“If music be the food of love then play on”
It may be music that feeds love according to Shakespeare but it is lust that drives Arrow and Traps’ interesting production of Twelfth Night, playing in rep with Othello at the Upstairs at the Gatehouse Theatre in Highgate. Sebastian and Antonio have been shagging for three months, Feste is pining for Maria, Olivia’s loins are thrustingly on fire for Cesario, Orsino and Cesario all but do it on the bed and on the floor – what country friends is this? Well it’s a most libidinous Illyria.
Ross McGregor’s production thus puts sex firmly on the table, a bold move and one which pays off in the first half, upping the stakes in familiar relationships and teasing insights into lesser explored ones. So whilst it is no surprise that Olivia and Orsino want to get laid, it’s good to see it acknowledged so explicitly for once. But it’s also intriguing to see the depth of Malvolio’s feelings for Olivia as shown here and to consider the dynamics of a homosexual relationship between Sebastian and Antonio.
The depth of this interrogation of the text doesn’t quite follow through into the second act though, as the production fits into the contours of Shakespeare’s plotting in the smartly designed tripartite set design. Thus Alex Stevens’ Sebastian (and indeed Spencer Lee Osborne’s Antonio, hell, pretty much the entire cast) are revealed as sexually fluid, which ducks some of the trickier questions about sexual identity that were being toyed with earlier.

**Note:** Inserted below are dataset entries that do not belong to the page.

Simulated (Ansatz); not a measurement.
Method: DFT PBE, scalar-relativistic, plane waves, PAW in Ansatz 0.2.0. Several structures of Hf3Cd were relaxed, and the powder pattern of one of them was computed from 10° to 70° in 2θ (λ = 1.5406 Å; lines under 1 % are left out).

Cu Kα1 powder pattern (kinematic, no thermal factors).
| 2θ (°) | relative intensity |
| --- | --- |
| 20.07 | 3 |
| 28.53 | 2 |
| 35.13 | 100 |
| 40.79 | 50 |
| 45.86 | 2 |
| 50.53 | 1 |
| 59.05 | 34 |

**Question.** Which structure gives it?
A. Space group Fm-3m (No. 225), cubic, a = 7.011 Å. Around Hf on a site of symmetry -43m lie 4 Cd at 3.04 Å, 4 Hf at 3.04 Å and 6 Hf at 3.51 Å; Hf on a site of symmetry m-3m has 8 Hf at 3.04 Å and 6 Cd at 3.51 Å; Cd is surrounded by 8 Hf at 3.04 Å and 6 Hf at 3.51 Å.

It is an appealingly performed Twelfth Night though. Cornelia Baumann’s Olivia is vividly done and captivatingly spoken, Pippa Caddick’s Viola an intelligently playful interpretation who finds real pathos in a beautifully staged reunion scene and whether through necessity in cross-casting or design, Adam Elliott’s casting as Malvolio is inspired. A younger, funnier (the letter scene is brilliant), and dare I say it sexier take on the role, it’s thus less of a stretch to imagine he’d think he’d have a chance with Olivia and more tragic when he’s taken down.
As with previous Arrows and Traps performances I’ve seen, music plays a big role and here, it is Lloyd Warbey’s mournful pierrot of a Feste who takes centre stage. Whether serenading Orsino with Alanis Morissette’s ‘Simple Together’, delivering melancholy versions of Proclaimers and Queen classics, or leading a clever mash-up of Sleeping At Last’s ‘Tethered’ with ‘The Rain It Raineth Every Day” to close the show, Pascal Magdinier’s arrangements are an atmospheric way to bring a contemporary edge to the production, even as it is played in traditional costume.